/BP 44, fol. 114/
I beg your Pardon for making you so slow a return of my H. T. for your exc. Letter of the 26 of Dec. & I shud have needed your pardon much more, had your favors in it been lesse: The excesse of them in such variety of obligations; justifys me in the leisure I take to taste & enjoy ech endearing Circumstance a part: weighing & comparing with one another the several Delights I owe you.
I shud despaire of efficacy to convince you by anything that can flow from a Pen annimate but with such Dull reflections as mine.
Lest I shud incurre the Taxe, either of Hyp. if I shud by Sil. confesse an assent in matters of Rel. where I am not convinc't: or of Perversenesse shud I dissent without showing cause for it.
Could I admit of such a Doctrine, that in the Affaire of our Faith I ought to be swayed by any humane Auth. either of one or many; I shud at this instant publish a Valediction to my Op. what great wits soever <may> sustayne them; as willingly as I do here grant you the Preheminence above the hihest I have knowne.
Their veracity I attribute infinitely unto, from a due Cons. of all those happie Circ. wherewith your Eloq. authorizes it.
You cannot aggravate their Impiety enough.
If any former slip of my Pen can be but wrested to such an injustice, let me purge my selfe by a solemn Rec. But I hope my words imported not any such sense, I am sure my sense intended not any such words.
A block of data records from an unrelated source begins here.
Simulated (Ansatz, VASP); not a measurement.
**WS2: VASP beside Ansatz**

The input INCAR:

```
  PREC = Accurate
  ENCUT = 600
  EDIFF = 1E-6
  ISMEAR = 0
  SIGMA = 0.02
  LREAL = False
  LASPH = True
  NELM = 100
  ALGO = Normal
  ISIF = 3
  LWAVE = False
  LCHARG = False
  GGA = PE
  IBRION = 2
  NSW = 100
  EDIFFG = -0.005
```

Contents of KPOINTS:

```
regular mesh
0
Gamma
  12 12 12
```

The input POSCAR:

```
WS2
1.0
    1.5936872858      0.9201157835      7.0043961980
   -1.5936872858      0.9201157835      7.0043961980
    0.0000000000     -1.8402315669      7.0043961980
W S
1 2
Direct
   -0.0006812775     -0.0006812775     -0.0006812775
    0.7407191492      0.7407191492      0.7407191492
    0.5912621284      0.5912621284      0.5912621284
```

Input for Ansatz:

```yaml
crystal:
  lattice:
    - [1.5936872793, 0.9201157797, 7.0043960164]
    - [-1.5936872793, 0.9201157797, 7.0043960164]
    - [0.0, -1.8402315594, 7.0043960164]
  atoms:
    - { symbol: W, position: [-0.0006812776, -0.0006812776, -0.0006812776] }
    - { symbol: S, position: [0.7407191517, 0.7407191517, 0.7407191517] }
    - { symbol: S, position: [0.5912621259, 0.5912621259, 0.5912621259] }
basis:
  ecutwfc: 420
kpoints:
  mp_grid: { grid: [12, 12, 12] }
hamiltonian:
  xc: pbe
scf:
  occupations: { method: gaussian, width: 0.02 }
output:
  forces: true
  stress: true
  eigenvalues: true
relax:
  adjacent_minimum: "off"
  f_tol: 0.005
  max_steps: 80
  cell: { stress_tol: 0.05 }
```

Wherein by 2 restrictions I am safely protected from any just Imp. of so injust a Negative. The one by the very Exc. of many Cases attributes to their Test. a Validity in many: the other allowes it an induceing Power in the very denying it a Convincing one: & tends no way to an Exclusion but onely to a Qualification of their Evidence.
/BP 44, fol. 114v/
Wherein I can in no wise Venture to give Sentence upon their Evidence
Little of materiall or waighty can be said on this subjecte that his rare & piercing observation has not anticipated.
And this I hope I may safely affirme without wrong either to their abilitys or good Wills.
In which I have prevented the need of Examples by many instances both of &c.
Some of which I take to be Beames, all more then Moates, fit to be removed out of their Eyes, before we can with reason resigne up our Senses to their Guidance & Mamid [blank space in MS, 10 characters] Aire-beaters
No marvell that to decide such they shud want wills, having neither meanes nor occasion to actuate their abilitys; or that they shud want abilitys, having noe provocations that might stimulate their wills.
These were the Considerations that possest me when &c.
Shud I [d] grant them all to be true, it woud not follow that they were sufficinet: till it did appeare, (which I think never will, tho for the present we will suppose it.)
My former Instances I conceive have sufficiently evinc't.
Will bring you into a Circle (of Augmentation)
To border upon Impossibility.
Are delivered by such a Multitude of men, as contayne in them all the Variety of Dispositions & Affections incident to the Nature of man.
The [Unfrustrable] apetence of Truth an appropriate of humane nature.
Which for brevity sake I note onely in the margent, pronounce to me in as cleere a sence as may be, the sufficiency of Scripture & superfluity of relying upon Traditions.
The organ then of our motion to hev'n being Faith & that Faith the strongest assent of our soules; the Ground upon which it must March ought to be no lesse /BP 44, fol. 115/Solide then Infallibility: since the strongest assent cannot be given but upon the strongest Inducement.
And lastly, I beleeve, that all Points whatsoever of Christian Religion[?] are there set downe as perspicuously & as cleerly intelligible to all Capacitys, as they are [d] cleerly necessary to be beleeved by all: & that God's Mercy in the Merits of Christ, accepting alike the fayth resultant from the Dark mists of the ignorant, & from the Cleerest intelligence of the Learned; the Lambe may wade to his Blisse, through the same water throu which the Elephant may swimme.
Besides God's equallizing Capacitys by his acceptance.
Let me have your Patience or your Pardon a Little farther. [blank space in MS, 6-7 characters] Lucida intervalla
In the happyer as well as more Monarchicall Condition of [d] &c.
Since it was a Forme not chosen for the best, but impos'd by adversity & oppression: which in the beginning forc't the Church from what it wisht to what it might.
How Camelion like that has been, how various is as visible as greene.
Not the safest Course, for he would be found packing towards &c.
The Ballances being so equally pois'd that the overbearance of either scale is hardly perceptible.
As we do in the other most true & prime Emanation of Nature, Friendship, which on your part to me I am [...] must needs spring from thence; since my small merit affords no other motive: & as for mine to you, I am sure it is impossible without an entire concurrence of all the forces of sympathy, for any &c
Differencyes being rightly reconcilable onely by such Mediums as both Partyes consent in.